Banned wagon: global
A weekly survey of world restrictions on freedom and free trade
One of the arguments advanced in favour of the war on Saddam Hussein's regime is that it will enable the West to end economic sanctions against Iraq. But Iraqi businessmen shouldn't hold their breath. You don't need to be at war against the West in order to qualify for a trade ban.
From the early days of Fidel Castro's rule, Cuba has been subject to a complete trade embargo with America. The ban extends to Americans travelling to Cuba to spend their money on the island itself, as Joan Slote of San Diego discovered to her cost last month when she was fined $8,000 by US customs. Her crime? To travel to Cuba on a cycling holiday. Although she believed the holiday to be within the rules of the embargo, since she had entered Cuba via a third country, Canada, she had made the mistake of bringing home two souvenirs worth a total of $1.

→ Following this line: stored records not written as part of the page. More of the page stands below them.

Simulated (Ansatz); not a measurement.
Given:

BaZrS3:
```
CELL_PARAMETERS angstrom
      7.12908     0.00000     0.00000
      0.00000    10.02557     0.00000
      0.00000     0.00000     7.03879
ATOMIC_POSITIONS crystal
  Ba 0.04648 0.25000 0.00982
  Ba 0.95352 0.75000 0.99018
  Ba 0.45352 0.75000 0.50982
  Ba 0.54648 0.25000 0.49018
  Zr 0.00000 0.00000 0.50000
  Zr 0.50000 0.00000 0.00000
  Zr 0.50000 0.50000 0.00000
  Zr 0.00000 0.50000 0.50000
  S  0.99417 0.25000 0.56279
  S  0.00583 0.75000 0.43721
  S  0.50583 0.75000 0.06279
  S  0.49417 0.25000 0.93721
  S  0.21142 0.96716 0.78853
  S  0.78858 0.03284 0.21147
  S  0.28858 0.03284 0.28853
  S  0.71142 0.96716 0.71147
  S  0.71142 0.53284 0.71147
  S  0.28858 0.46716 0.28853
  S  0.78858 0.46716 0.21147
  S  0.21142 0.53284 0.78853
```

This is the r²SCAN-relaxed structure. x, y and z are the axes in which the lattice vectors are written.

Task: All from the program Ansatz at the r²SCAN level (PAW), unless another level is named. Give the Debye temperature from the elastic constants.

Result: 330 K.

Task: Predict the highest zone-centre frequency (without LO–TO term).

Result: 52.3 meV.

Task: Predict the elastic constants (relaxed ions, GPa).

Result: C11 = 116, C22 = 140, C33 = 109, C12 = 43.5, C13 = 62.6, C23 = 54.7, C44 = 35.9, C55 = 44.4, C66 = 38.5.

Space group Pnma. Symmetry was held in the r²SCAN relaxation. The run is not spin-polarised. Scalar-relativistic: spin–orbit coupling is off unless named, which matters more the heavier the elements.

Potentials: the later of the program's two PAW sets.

Fidel Castro may be a brutal dictator whose communist regime has impoverished his country, but it is hard to see what a trade embargo does to help Cuba's poor. Not only does it impoverish them further; it also acts as a disincentive for Cubans to rebel against communism: how could we enrich ourselves through capitalism, a Cuban tobacco farmer might well reason, when our most obvious market is completely closed to us? Neither is Cuba any longer engaged in a military stand-off with the USA. The master it once served, the USSR, no longer exists, and Castro's regime has not been linked with any terrorist threat.
Forty years after the missile crisis, however, there are some Americans who still have reason to fear the threat from Cuba: tobacco farmers, cigarmakers and people in other industries which might find themselves having to compete with imports. The truth is that the trade embargo remains because it suits American vested interests too well not to have competition from a low-wage economy 90 miles off the coast of Florida.